I didn’t want to discard any connection to my past.
So how would I decide what to keep and what to throw away? How could I dispose of my grandson’s first birthday party announcement? My granddaughter’s childish stick figure drawing, her and me with the words “together forever”? The note from my daughter when she was a teenager stating how she appreciated my parenting? My mother’s beautiful handwriting?
I kept most cards from our children and grandchildren, and at least one or two of every deceased relative. I also kept every single one of my husband’s hundred cards given through the years, and plan to tape them to our bedroom wall next Valentine’s Day. I kept many family members and a few friends’ cards.

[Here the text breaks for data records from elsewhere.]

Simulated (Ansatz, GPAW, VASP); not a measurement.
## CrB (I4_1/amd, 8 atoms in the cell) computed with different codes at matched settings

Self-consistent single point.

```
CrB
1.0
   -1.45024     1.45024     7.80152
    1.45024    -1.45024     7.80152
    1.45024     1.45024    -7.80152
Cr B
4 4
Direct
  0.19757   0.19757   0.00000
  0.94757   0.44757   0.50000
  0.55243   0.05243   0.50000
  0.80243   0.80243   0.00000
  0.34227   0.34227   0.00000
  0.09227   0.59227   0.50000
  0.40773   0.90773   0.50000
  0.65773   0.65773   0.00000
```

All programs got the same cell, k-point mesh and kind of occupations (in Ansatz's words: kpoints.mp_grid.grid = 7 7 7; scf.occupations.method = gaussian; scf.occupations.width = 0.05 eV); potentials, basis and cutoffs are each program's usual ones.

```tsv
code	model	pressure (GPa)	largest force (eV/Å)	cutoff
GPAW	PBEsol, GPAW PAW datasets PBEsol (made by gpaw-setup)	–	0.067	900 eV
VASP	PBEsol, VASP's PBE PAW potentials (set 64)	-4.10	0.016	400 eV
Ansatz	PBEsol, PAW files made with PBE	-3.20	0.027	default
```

Almost half of the cards and envelopes were thrown into a huge pile. I wish I was diligent about replies, and after the afternoon of re-reading, I will try harder. I appreciate each correspondence because that huge assortment of drawings, pictures, and words humbled me in a surprising way. So many people connected to me. I was loved—and overwhelmed.
Many times in the Bible, God tells us to remember. Remember, not just how he helped the Israelites, but what he has done in our lives. He has caused his wonders to be remembered; the Lord is gracious and compassionate. Psalm 111:4.
Each beautiful card brought back memories and a nostalgic history drew me a picture of what God has done by bringing loved ones near.